Section: Daily Dispatches

By Bambang Dwi Djanuarto and Berni Moestafa
Bloomberg News Service
Saturday, August 11, 2007

JAKARTA, Indonesia -- Freeport-McMoRan Copper & Gold Inc., the world's second-largest copper producer, should lower maximum daily production at its Grasberg mine in Indonesia to reduce environmental damage, according to government auditors.

Indonesia should reduce the production limit to between 200,000 tons and 250,000 tons of ore a day from the current cap of 300,000 tons, said Witoro S. Soelarno, head of mine inspection at the nation's Energy Ministry and a member of the auditors. The cut is to limit environmental damage, he said.

"We hope the audit results can be implemented this year," Soelarno said in a telephone interview today. The government has yet to adopt the team's recommendation, he said.

Reducing output at the mine, which provided almost 4 percent of the world's mined copper last year, may help support prices amid speculation losses linked to U.S. subprime mortgages will spread to commodities. Copper, nickel, and zinc prices fell in London yesterday, capping a third straight week of declines.

Copper for delivery in three months dropped $20, or 0.3 per cent, to $7,450 a ton on the London Metal Exchange yesterday. The price declined 2.9 percent this week, while nickel fell 8.6 percent, and zinc dropped 0.9 percent.

New Orleans-based Freeport normally produces about 220,000 tons of ore a day at Grasberg, said Mindo Pangaribuan, a spokesman for the company's Indonesian unit in Jakarta.

Freeport's operations are "in line with government regulation and follow the requirement set under the environmental impact analysis," Pangaribuan said today.

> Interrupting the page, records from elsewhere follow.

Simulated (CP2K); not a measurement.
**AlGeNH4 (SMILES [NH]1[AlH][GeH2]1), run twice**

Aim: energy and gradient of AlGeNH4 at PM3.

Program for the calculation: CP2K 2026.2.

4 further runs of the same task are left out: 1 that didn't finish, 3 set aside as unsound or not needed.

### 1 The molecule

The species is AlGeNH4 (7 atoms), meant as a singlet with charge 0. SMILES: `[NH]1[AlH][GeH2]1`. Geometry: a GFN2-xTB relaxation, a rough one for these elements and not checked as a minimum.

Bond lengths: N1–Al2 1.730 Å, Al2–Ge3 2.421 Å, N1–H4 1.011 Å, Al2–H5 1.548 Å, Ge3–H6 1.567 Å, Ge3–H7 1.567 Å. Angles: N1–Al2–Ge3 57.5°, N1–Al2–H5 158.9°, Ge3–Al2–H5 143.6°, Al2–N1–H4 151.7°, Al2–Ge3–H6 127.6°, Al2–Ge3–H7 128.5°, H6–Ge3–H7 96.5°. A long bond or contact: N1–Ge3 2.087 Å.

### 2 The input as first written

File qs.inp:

The company targets a production rate of 220,000 tons to 230,000 tons a day under a five-year plan, Pangaribuan said. He declined to say whether Freeport plans to change the target.

Indonesia initiated the audit after local activists last year called for a shut down of the Grasberg mine, in Papua, as Freeport doesn't do enough to benefit local people.

In May 2006, a team of legislators inspecting Grasberg's open-pit mine claimed they had found environmental violations that allegedly threaten the area's ecosystem. Two sites at Grasberg mine don't meet environmental standards, Soelarno said without elaborating.

The audit recommends Indonesia revise the method used for calculating Freeport's royalty payment, he said. Instead of calculating the royalty on a three-month basis, the government should calculate the amount on a per-transaction basis, he said.

Freeport should also pay a royalty on sulfuric acid it sells from its copper smelter in East Java to PT Petrokimia Gresik, Soelarno added. The smelter processes about 30 percent of Grasberg's mine output, he said.

The audit suggests the government ask Freeport to increase the amount it processes at its East Java smelter to 40 to 50 percent of Grasberg's output, he added.

Freeport runs Grasberg under a 30-year contract with the government that started in 1992 and can be extended for up to a further 20 years. The terms can only be modified by agreement of both parties, Freeport spokesman William Collier said Feb. 10 last year. Grasberg is also the world's largest gold mine.